Re: Shrinking a device - performance?

From: Duncan <1i5t5.duncan@cox.net>
To: linux-btrfs@vger.kernel.org
Subject: Re: Shrinking a device - performance?
Date: Fri, 31 Mar 2017 05:26:39 +0000 (UTC)	[thread overview]
Message-ID: <pan$5c23$ddaeadec$128532fd$8595ddc4@cox.net> (raw)
In-Reply-To: CAP8EXU2ufgLWL+kgKtaLjqHDBGV1OB8GWy+efCJf4Knb0DaEPQ@mail.gmail.com

GWB posted on Thu, 30 Mar 2017 20:00:22 -0500 as excerpted:

> CentOS, Redhat, and Oracle seem to take the position that very large
> data subvolumes using btrfs should work fine.  But I would be curious
> what the rest of the list thinks about 20 TiB in one volume/subvolume.

To be sure I'm a biased voice here, as I have multiple independent btrfs 
on multiple partitions here, with no btrfs over 100 GiB in size, and 
that's on ssd so maintenance commands normally return in minutes or even 
seconds, not the hours to days or even weeks it takes on multi-TB btrfs 
on spinning rust.  But FWIW...

IMO there are two rules favoring multiple relatively smaller btrfs over 
single far larger btrfs:

1) Don't put all your data eggs in one basket, especially when that 
basket isn't yet entirely stable and mature.

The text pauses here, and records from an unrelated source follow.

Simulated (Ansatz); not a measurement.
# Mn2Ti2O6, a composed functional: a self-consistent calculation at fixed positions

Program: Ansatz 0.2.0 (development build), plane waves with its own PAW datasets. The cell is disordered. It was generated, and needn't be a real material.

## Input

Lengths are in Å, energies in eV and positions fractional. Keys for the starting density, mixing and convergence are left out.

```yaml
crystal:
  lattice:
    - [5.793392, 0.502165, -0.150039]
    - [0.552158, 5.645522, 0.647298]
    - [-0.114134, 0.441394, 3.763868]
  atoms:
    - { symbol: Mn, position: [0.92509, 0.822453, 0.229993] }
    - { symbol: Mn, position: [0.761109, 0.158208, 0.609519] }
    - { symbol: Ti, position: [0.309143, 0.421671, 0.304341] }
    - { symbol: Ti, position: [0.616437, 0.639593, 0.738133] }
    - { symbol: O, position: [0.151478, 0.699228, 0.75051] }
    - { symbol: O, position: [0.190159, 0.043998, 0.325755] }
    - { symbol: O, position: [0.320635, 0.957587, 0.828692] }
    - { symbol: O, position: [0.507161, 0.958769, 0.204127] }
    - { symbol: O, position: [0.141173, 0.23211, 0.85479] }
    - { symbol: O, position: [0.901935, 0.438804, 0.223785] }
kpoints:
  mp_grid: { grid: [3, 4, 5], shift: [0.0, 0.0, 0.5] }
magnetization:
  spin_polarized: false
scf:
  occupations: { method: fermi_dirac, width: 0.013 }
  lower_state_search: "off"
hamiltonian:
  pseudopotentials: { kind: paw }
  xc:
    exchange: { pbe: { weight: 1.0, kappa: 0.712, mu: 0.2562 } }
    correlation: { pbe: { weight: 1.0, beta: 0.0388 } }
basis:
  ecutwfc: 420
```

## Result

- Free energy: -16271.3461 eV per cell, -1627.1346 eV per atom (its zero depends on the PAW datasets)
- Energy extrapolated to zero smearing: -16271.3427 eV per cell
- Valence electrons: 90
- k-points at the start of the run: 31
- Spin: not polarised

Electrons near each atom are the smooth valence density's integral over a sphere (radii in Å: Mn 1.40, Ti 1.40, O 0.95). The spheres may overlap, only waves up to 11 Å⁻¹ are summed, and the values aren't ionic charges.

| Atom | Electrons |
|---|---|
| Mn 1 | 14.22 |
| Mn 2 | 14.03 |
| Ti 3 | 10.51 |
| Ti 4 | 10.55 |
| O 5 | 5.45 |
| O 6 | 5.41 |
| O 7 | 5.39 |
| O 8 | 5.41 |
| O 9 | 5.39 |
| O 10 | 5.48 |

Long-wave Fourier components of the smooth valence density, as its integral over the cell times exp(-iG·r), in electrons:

A mantra commonly repeated on this list is that btrfs is still 
stabilizing, not fully stable and mature, the result being that keeping 
backups of any data you value more than the time/cost/hassle-factor of 
the backup, and being practically prepared to use them, is even *MORE* 
important than it is on fully mature and stable filesystems.  If 
potential users aren't prepared to do that, flat answer, they should be 
looking at other filesystems, tho in reality, that rule applies to stable 
and mature filesystems too, and any good sysadmin understands that not 
having a backup is in reality defining the data in question as worth less 
than the cost of that backup, regardless of any protests to the contrary.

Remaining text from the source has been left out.